‘Shady track records’ hound PH-China infra firms

Chrisee Dela Paz
‘Shady track records’ hound PH-China infra firms
(UPDATED) But the Bases Conversion Development Authority (BCDA) clarifies that the memoranda signed with these Chinese companies are only meant for 'feasibility studies'

MANILA, Philippines (UPDATED) – Various camps have raised concerns whether due diligence was observed in big-ticket infrastructure deals that the Philippines announced in China. It turned out some of the agreements signed went to a firm that was involved in a string of accidents in Vietnam, and another construction firm that was banned by multilateral lender World Bank.

A Philippine senator, a congressman, and a group of former senior government officials (FSGO) have raised concerns over the Chinese firms designated to spearhead the new projects as well as the procurement processes followed in these deals.

“It is imperative that the public understand whether these agreements have sovereign guarantees, are binding and exclusive or are just memoranda of understanding (MOUs) and, especially for those awarded to private companies, have followed bidding and procurement laws,” FSGO said in a statement on Wednesday, October 26.

This was echoed by Kabayan Representative Harry Roque, who said, “In pursuing this economic partnership with China, we also need to be wary that our laws should not be broken.”

“I have observed that at least 3 companies have shady track records in dealing with the Philippines,” he added.

Senator Panfilo Lacson, meanwhile, called on Malacañang to probe the recently-signed big-ticket infrastructure deals.
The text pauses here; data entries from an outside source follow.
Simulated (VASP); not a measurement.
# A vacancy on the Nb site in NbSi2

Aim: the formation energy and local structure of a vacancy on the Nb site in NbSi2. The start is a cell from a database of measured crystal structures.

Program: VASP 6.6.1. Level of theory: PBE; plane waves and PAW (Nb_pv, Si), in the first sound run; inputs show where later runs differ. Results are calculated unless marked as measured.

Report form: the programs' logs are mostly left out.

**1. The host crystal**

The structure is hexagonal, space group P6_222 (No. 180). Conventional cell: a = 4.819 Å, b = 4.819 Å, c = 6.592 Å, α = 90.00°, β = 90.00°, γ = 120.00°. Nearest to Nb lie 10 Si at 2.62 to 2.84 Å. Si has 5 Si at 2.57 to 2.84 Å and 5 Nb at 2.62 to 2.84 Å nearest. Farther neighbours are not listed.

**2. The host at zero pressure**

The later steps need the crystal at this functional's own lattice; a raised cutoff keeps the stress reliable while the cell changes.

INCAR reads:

China Railway Engineering Corporation, through an MOU with local firm MVP Global Infrastructure Group Limited, plans to invest $2.5 billion in infrastructure deals in the country. An Inquirer report said these include a massive Mindanao railway system.

The research unit of Fitch Ratings, BMI Research, had said the impression of Chinese construction deals could thwart infrastructure projects in the Philippines. (READ: What Duterte accomplished in China)

It cited as an example China Railway, the main contractor at the Cat Linh-Ha Dong elevated rail project site in Vietnam, where a string of accidents happened.

“In Vietnam, it resulted in government officials criticizing Chinese contractors of having poor safety practices, a concern that may be present in other markets,” BMI Research said in its October report.

String of accidents in Vietnam

Tuoi Tre News, a major daily newspaper in Vietnam, reported in November 2014 that the construction of China Railway’s Cat Linh-Ha Dong urban rail project was suspended after a passerby was killed and two others were injured by falling reels of steel from its construction site.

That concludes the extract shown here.